My paternal grandmother, Felicia, was Sicilian but raised in Brooklyn, NY. She lived to 100 years old, drinking martinis and playing bridge to the end. To say that I admire her and her spirit would be an understatement, and I've always felt a strong connection to her. That I also love Italy and all it embodies—il dolce far niente, the cuisines from north to south, the people, the wine—means that I am proud-bordering-on-smug to claim my 1/4 Sicilian ancestry.
So it was with baited breath that I called my father (her son) one day a few years ago to ask for the secrets of nonna Felicia's Bolognese ragú. (If you're familiar with Italy's geography, you'll note that Bologna and Sicily are not neighbors, and that Brooklyn is farther still. Fine. But she had a legendary Bolognese ragú and she came from the mother country. Don't ruin it.)
I anticipated that my father would whisper the name of some wonderfully hard to find ingredient. Or some surprising technique that I'd practice and that would link Felicia and I together, culinarily, forever. "Ok," he started and I listened, pen and paper at the ready. "So Felicia's Bolognese used either half ground pork and half beef, or all beef. Do you use red wine? She used red wine." Yes, yes, check. What's the secret? "Tomato paste?" "Yes, dad, I use tomato paste."
"Do you know to put a little sugar in?" "YES I KNOW THAT." "Ok!" He was laughing at me. "And what about the mustard?"
"I'm sorry, what?"
"Felicia used French's yellow mustard in her Bolognese. Did I never tell you that? Just a bit, not even a whole teaspoon. But every time."
Mustard!? French's yellow mustard! For a moment, I seethed; my hopes were dashed. I would not need to import anything from some old Italian artisan at great cost. I could go anywhere from Whole Foods to Costco. It seemed so American, so common, so un-special. Plus, what could a smidge of yellow mustard add to the flavor of a rich meat sauce?
But of course I had to try it and, dear reader, I can admit when I'm wrong.
Having lived in Brooklyn in the 1920s and then California from the '30s on, of course she cooked with French's yellow mustard. As we do now, she used ingredients that were in favor and were readily available. She employed the tang and bite of French's yellow mustard the way that we're incorporating tahini into damn near everything. I have since acquired a box of her recipes, which feature many American relics of the time: crisco, margarine, "1 jar of cocktail sauce," so much sherry. Frankly, it is equally nostalgic and annoying.
Her recipes are not filled with the Sicilian secrets I'd hoped to excavate. Instead, they reflect who and where she was, and who she cooked for: for friends (variations on cheese sticks, all with a brick of cream cheese), for celebrations (Betty Crocker-style upside down cakes galore), for family (sweet notes on her recipe cards about who liked something best), and with the ingredients of the time.

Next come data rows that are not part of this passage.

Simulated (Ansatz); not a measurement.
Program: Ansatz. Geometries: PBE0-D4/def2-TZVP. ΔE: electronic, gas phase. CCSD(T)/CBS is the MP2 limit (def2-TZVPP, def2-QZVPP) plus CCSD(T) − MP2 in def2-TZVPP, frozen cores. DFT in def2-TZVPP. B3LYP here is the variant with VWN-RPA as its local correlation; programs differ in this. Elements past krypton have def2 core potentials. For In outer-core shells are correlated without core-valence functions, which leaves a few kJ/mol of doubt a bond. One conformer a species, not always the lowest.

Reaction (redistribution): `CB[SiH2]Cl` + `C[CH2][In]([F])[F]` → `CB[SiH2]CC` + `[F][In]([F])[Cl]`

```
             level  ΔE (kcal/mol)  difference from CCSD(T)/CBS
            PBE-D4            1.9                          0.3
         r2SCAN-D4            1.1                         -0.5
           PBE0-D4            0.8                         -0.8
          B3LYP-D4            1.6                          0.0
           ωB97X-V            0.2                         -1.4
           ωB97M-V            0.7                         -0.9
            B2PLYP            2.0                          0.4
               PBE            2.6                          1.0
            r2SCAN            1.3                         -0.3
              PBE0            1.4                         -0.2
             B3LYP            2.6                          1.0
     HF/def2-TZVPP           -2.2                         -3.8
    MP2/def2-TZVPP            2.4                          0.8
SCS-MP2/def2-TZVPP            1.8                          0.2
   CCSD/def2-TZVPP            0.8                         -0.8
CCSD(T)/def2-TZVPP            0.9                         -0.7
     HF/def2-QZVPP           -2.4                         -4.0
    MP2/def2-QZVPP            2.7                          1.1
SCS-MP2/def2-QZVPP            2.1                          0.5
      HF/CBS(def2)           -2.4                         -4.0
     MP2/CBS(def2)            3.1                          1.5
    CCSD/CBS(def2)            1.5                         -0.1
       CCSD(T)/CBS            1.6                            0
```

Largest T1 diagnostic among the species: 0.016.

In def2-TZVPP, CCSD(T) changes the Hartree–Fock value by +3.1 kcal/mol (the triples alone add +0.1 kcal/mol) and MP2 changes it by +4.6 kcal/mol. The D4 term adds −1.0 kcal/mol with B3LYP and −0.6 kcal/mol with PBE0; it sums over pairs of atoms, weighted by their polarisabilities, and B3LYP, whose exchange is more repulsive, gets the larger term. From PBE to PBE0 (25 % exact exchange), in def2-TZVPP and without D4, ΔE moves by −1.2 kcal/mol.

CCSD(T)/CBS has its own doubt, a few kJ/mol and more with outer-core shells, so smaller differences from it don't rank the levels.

I can recognize genius where I find it, though, autentico or otherwise. And her use of yellow mustard is genius. A small teaspoon goes a long way and the flavor is undeniably better, brighter, punched up with it. So now I use the un-special yellow mustard in every iteration: with mirepoix, with mushrooms, pork or beef, with a smidge of anchovy paste, with broth in place of canned tomatoes. But always, always with mustard. Just like nonna.
Trust me on this. Chop and dice and simmer your ragú to the sounds of opera's most classic arias and transport yourself to another place, another era.
It really does the trick, I promise.
Grandma Felicia, Grandpa Severiano circa 1942-ish
Five Ways: Bolognese Ragú
With a Mirepoix (and Leafy Greens)
There are "classic" ragú recipes with mirepoix (diced celery, carrot, and onion) and without, both claiming authenticity. I say it boils down to personal preference and what's on hand. Always use onions, they build flavor from the start, but the celery and carrot can be optional. Likewise with garlic. And if we're building on preference, add some leafy greens. Toss in fresh spinach or kale just before serving, mixing it up to let the greens wilt in the warm sauce, but not become too soggy. It's lovely.
In an effort to eat less red meat, I'll put raw mushrooms into a blender or food processor with a heaping handful of cashews and blitz until they kinda/sorta "resemble" ground meat. Then I pop that mixture into the pan and press on with the rest of the recipe. The rich, nutty, umami, earthy flavor is beyond. (The linked recipe is completely vegan. I use it solely for the mushroom mixture process and then return to this recipe.)
Another version made in an effort to lighten up the dish: ground turkey in place of beef or pork. I've made this many times and my favorite goes like this: ground turkey, white wine in place of red, and chicken or vegetable stock in place of the canned tomatoes. (Still use the mustard, of course.) It's a gorgeously light and still-comforting meal all it's own.
A "true" Bolognese ragú uses whole milk or cream toward the end of cooking. I prefer to dollop some really good ricotta on top just before serving or I'll really go for it with creamy burrata. Like the mirepoix, this comes down to personal preference, but I find that the addition of cream takes an already rich and indulgent dish too far for me. (Burrata, somehow, doesn't. Don't @ me.)
With Pancetta, Anchovy Paste, or Some Heat
Beyond the use of yellow mustard, I'll employ another flavor enhancer in the form of either: salty pancetta, rich anchovy paste, or a heavy pinch of red pepper flakes or Aleppo pepper. Whichever you choose, add it into the pan at the beginning, along with the onion, before the meat.
And the preferences continue: choose spaghetti, penne, orecchiette. Add halved cherry tomatoes. Do lentils in place of the meat. There are endless ways to modernize or play with Bolognese sauce. If a nonna in Bologna furrows her brow, maybe send her a jar of mustard.